Schuller...lays bare how white feminism, rooted in binary, dated understandings of womanhood...'is a political position, not an identity,' and has no interest in disrupting the status quo, or in a reallocation of power ... The most adept historian is one who can transform carefully mined nuggets of archival material into compelling, if not piquant, prose. Schuller is a gifted storyteller, her counterhistory equal parts writerly craft and scholarly diligence ... Schuller’s writing is strongest when locating the precise historical moments in which these feminist figures intersected ... Schuller takes care to render these women not as heroes and villains, but as studies in complexity, contradiction and nuance. Sometimes, though, the balance between the two subjects can feel off ... However, when Schuller does strike the right balance, as she does between the anti-trans feminist Janice Raymond and the trans theorist Sandy Stone, the result is mesmerizing. The Trouble With White Women is a welcome addition to the feminist canon. Undertaking the kind of critical labor necessary for engendering a truly liberatory feminism, Kyla Schuller is doing the work.
The brilliance of Schuller’s work is that she reveals that white feminism isn’t simply a politics, rather it is a mandate of a biopolitics—a wielding of science and government to regulate populations—that extends into the realms of the sciences, economics, and morality that empowers 'woman' through strengthening and securing 'whiteness' ... Schuller offers a refreshing contrast to a particular strand of 21st-century white feminism that willfully divorces human responsibility—arguably, to prevent the white male discomfort and anger that would threaten these white feminists’ power and popularity—for these systems ... Considering the examples of antiracist feminists provided in the book, who were ceaseless and tireless in their resistance efforts, and who attempted to leverage capitalist institutions to the best of their ability, Schuller’s critique of self-optimization would be strengthened through further, clearer differentiation from self-determination ... That capitalism is so utterly unavoidable is perhaps why Schuller’s proposed solution to this self-optimization feels both insufficient and unpromising ... in this world run by mediocre white men and their white feminist accomplices, I cannot imagine demanding less of our leaders, or ourselves.

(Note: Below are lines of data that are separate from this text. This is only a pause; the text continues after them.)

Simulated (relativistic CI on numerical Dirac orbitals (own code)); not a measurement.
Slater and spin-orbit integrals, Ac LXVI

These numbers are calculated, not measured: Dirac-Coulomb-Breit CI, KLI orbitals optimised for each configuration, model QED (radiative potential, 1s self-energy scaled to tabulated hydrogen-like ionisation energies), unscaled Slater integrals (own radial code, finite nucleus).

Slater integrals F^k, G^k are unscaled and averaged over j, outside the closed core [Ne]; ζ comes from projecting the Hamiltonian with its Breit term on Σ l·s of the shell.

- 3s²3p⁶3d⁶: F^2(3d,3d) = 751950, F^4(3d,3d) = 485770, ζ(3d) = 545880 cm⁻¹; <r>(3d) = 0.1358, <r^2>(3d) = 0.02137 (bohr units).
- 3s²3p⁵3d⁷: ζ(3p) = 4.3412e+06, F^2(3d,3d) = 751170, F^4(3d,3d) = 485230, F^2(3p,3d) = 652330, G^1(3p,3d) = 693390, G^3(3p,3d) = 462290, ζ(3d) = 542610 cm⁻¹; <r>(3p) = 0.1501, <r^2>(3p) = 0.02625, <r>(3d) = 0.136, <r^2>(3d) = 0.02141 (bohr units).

Schuller’s paired biographical approach and her pitting of white vs. intersectional models from the outset seems to risk entrenching a polarizing binary view which is surely not her intention ... Life was never so simple as her own data shows, even though the full range of intersectional issues...are not really addressed. And where do feminist men fit in? The data she has gathered is richer and more complex than the simple analytical model by which it is organized ... The biographical approach she uses also illustrates very clearly some of the problems of direct application of the concept of intersectionality ... It seems both simplistic and unnecessarily polarizing merely to pit 'white' against 'intersectional,' and to envision the defeat of the former by the latter as an event in the future ... Schuller has succeeded in her aim to give full recognition to many, distinguished women whose contribution has been overlooked, although her rewriting of the Sojourner Truth narrative may meet resistance ... Schuller has produced a work of impressive scholarship and research, from which many readers and students will benefit, though the rich and complex material she has assembled seems to demand a more nuanced analytical model.